Northcote’s Chief Executive Officer Randall Connally said, “2013 saw us significantly expand our acreage, proven reserves, well count, production and future development opportunities in both Osage County and beyond at a relatively low cost. Having achieved our stated ambition of increasing the operating footprint to over 6,000 acres, in 2014 Northcote will focus on the considerable development potential on our leases and in the process crystallise the value of our expanded asset base through higher production and internal cash flow levels. Over the coming 12 months we will implement a number of initiatives in Osage County including drilling, workovers of existing wells, and frack programmes, as we look to hit our July 2014 250 BEOPD production target, and build on our proven reserves which currently stand at 2.49 million BOE.”

Osage County Properties:

Northcote holds approximately 4,620 net acres in Osage County, which is comprised of four core properties, these are:

-Horizon Project (50.15% WI and 39.8% NRI);
-Mathis Project (70% WI and 54.6% NRI)
-OKE Project (100% WI and 41.25% NRI); and
-Zink Ranch Project (formerly North Cleveland) (78% WI and 54% NRI)

This provides the Company with interests in 36 producing wells across the county which together account for 90% of the Company’s total production.

During 2014 the Company’s first target is to achieve 250 net BOEPD of production by 31 July 2014 and Northcote’s planned work programme is focussed on achieving that target. The planned programme includes the completion of numerous production-enhancing workovers, the continuation of the fracking campaign and also the completion of new well drilling, where the wells will be targeting either the Mississippian or other shallower zones.

Northcote has a number of ongoing initiatives which include the fracture stimulation of the Moursand A-2, the fourth well in its 2013 programme. This was originally intended to have been initiated in December 2013 but was unfortunately delayed because of the severe winter ice storms that impacted much of the mid-west and east coast regions of the United States. This fracture stimulation is being rescheduled for early February 2014.

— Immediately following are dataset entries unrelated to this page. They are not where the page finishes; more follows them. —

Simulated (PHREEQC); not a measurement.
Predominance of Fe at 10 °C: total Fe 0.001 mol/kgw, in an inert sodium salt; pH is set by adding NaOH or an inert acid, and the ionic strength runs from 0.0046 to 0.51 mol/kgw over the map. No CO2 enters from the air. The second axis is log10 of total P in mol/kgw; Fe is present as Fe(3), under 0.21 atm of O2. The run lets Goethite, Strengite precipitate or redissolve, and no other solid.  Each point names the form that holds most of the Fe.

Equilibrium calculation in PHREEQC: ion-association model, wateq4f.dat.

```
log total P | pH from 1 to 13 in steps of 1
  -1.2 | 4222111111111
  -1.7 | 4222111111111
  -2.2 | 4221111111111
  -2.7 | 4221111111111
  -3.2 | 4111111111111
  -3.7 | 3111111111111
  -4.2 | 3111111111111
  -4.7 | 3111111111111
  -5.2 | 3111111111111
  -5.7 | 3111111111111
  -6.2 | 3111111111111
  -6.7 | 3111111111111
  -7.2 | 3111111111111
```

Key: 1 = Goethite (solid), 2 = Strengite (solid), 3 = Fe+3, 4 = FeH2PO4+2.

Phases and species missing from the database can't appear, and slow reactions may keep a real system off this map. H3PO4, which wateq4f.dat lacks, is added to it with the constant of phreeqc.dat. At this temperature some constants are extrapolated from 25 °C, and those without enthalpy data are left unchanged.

Furthermore the Company also elected to participate in the deepening of the Burkhart#1 well on the Horizon Project to target the Mississippi Lime formation. Having originally been drilled to and produced from the Mississippi Chat formation, the well successfully reached its target depth of 4,226 feet and is to be completed in Q1 2014.

The major focus of Northcote’s 2014 work programme will be at the newly acquired Zink Ranch project where at least two new wells will be drilled in 2014 in addition to 14 workovers of existing well bores. Additionally, the Company intends to complete the previously announced Mathis well and possibly drill one additional well on the Mathis lease in 2014. Finally, the Company is assessing the potential to drill one new well on the OKE properties following completion of an infrastructure upgrade currently underway on these properties.

The farm-out of up to 70% of the Company’s working interest in the Mathis well has been increased slightly, with the Company now seeking to farm-out up to 80% of its working interest in the well. This process is well-advanced with the majority of the targeted working interest having been allocated to farm-out partners. The Company expects that the farm- out will be completed and the well will spud in Q1 2014.

After completion of the Moursand A-2 frack, six horizontal wells located within the Osage County Properties remain unfracked and with this in mind, Northcote intends to continue the frack programme during 2014, which it expects to deliver cost-effective incremental production.

As mentioned above, Northcote is also currently undertaking improvements to infrastructure at the OKE Project focussed on improving the long term development potential of the asset. This work is progressing well and following its completion, expected by mid-February 2014, the site will have a significantly enhanced production capacity. The infrastructure upgrade includes installation of additional electric lines, additional pipeline capacity to manage increased volumes of both natural gas and salt water for disposal and workover of the salt water disposal wells used to dispose of produced water volumes from producing oil and gas wells. As a result of this upgrade work, production at the OKE project was disrupted during Q4 2013.

The Company has continued to produce at approximately 100 BOEPD despite the OKE project upgrade work. Approximately half of the wells will be restored to full time production at the end of January 2014 with the remainder back in full time producing status in February 2014. The Company plans to refinance the BlueRock facility during the course of 2014, the completion of which will improve Northcote’s net production from the OKE project. Northcote expects to realise a higher overall production level for the Company as a whole when the OKE properties are restored to full time production and once the effect of the 2014 work programme continues to increase our production.

The company’s operations outside of Osage County include working interests in three properties namely; the East Blackwell Skinner Sands Unit (‘East Blackwell’) in Kay County (80% WI); the Woods County Project (0.125% WI); and the South Weslaco Project in Texas (25% WI).

The South Weslaco project in Texas generates material revenues net to the Company. The asset is performing in line with expectations and with this in mind, there is no work planned at this site in 2014.

The Directors believe East Blackwell in particular has the potential to provide significant value through the implementation of relatively low cost initiatives. Minimal expenditure to improve the efficiency of the existing wells on the site has already doubled production to 6 BOPD since the project was acquired which contributes positively to the Company’s overall cash flow. Combined with the proceeds from the farm-out completed in tandem with the acquisition, it is expected Northcote will earn back the original cash investment before the end of 2014.